The Mishnah records the debate between Beit Shammai and Beit Hillel regarding a sealed earthenware container that contains food, drink and a meineket (pipe used for siphoning) and is located in the same room a corpse. We have already learnt that a kli cheres tzamid patil (sealed earthenware vessel) protects its contents from becoming tameh when situated in an ohel ha'met (under the same cover as a corpse). Beit Hillel rule that that is indeed that case in the Mishnah and all the contents remain tahor. Beit Shammai however disagree and maintain that the meineket becomes tameh. Beit Hillel ultimate agrees with Beit Shammai.

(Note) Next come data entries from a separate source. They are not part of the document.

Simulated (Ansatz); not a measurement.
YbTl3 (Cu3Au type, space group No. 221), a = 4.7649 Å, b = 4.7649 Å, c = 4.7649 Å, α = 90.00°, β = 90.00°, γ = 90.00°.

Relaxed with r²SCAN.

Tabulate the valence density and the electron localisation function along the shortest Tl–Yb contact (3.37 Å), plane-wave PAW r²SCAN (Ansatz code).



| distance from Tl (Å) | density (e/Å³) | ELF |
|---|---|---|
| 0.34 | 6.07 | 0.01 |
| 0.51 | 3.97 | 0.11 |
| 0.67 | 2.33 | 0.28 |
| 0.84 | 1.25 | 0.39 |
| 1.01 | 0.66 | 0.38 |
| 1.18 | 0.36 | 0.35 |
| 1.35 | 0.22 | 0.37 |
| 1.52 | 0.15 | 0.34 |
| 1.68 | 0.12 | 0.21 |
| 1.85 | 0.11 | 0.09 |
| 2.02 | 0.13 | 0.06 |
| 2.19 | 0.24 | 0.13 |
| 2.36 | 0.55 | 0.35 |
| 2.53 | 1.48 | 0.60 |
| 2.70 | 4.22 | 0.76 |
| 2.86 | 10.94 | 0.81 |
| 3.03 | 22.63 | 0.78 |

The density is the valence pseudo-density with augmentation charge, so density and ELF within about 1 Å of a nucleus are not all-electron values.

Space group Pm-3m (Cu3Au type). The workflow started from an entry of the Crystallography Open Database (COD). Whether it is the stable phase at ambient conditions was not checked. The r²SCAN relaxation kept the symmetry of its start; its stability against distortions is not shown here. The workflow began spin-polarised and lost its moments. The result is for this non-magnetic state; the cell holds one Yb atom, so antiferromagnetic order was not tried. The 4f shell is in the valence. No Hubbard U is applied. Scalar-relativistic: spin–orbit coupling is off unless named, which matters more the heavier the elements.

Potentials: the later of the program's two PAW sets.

The Bartenura, Rash and Raavad explain that this meineket in our Mishnah is made of metal. The reason why the meineket is tameh is due to a gezeira (rabbinic decree) out of concern regarding interactions between an am ha'aretz (one not versed with the laws of tumah) and a chaver (one that is). A chaver assumes anything he borrows from an am ha'aretz is tameh. The chaver will still be willing to borrow keilim from an am ha'aretz that can be purified through immersion in a mikveh. Consequently, prior to the gezeira, the chaver might borrow a metal kli from an am ha'aretz and assumed immersion in a mikveh would be sufficient for its use by nightfall. In truth, that kli may have been in a sealed kli cheres in an ohel ha'met. Since a kli cheres tzamid patil protects its contents from becoming tameh, that detail would not be worth sharing when the kli is being shared. However, since a kli cheres tzamid patil only protects the contents if it is tahor and keilim of an am ha'aretz are assumed to be tameh, the kli would be tameh met and require the seven day purification process (rather than just immersion in a mikveh). In other words, the chaver would end up using a tameh kli under the assumption that it was tahor after taking his precautions. Consequently, the gezeirah was put in place, that the tahor kli cheres tzamid patil would not protect such keilim - keilim that would have been borrowed - from becoming tameh in an ohel ha'met so that such an error would not occur.
According to this understanding, the principle in this Mishnah is the same as the Mishnah in Ohalot (5:3) and discussed in detail in Eduyot (1:14).
The Rambam however explains our Mishnah very differently and is unrelated to that above gezeira. The Rambam understands that the meineket is made of earthenware and is sticking out of the barrel. The Aruch HaShulchan (Tumat Met 48:1-6) explains that this is for several reasons. Firstly, since the principle is discussed elsewhere, a different case based on the same principle appears unnecessary. Secondly, the meineket ordinarily sticks out of a barrel.
The Aruch HaShulchan explains that the debate between Beit Shammai and Beit Hillel then is whether the bend in the meineket that is outside the barrel makes the meineket considered sealed. The final position of Beit Shammai is the that the bend is not enough to save the meineket from becoming tameh, but is sufficient to prevent the tumah from entering the barrel.
The Gra however asks that if our Mishnah is indeed a new case where Beit Hillel ultimately agreed with Beit Shammai then why is it not listed in the first perek of Eduyot. After listing several questions against that Rambam, the Mishnah Achrona, maintains that this is the strongest argument against the Rambam, that does not have an answer.
The Nimukei HaGriv however suggests an answer. Recall that masechet Eduyot was taught on the day that R' Elazar ben Azarya was appointed the Nasi. The Nimukei HaGriv also notes that R' Yehoshua was one of the students of Beit Hillel (Chagigah 24). Consequently, according to the Rambam, it is possible that at the time Eduyot was taught, "Beit Hillel" had not yet retracted as recorded in our Mishnah. The novelty of this explanation then is that the Mishnayot in the first perek of Eduyot are not a comprehensive list of the cases where Beit Hillel took the position of Beit Shammai.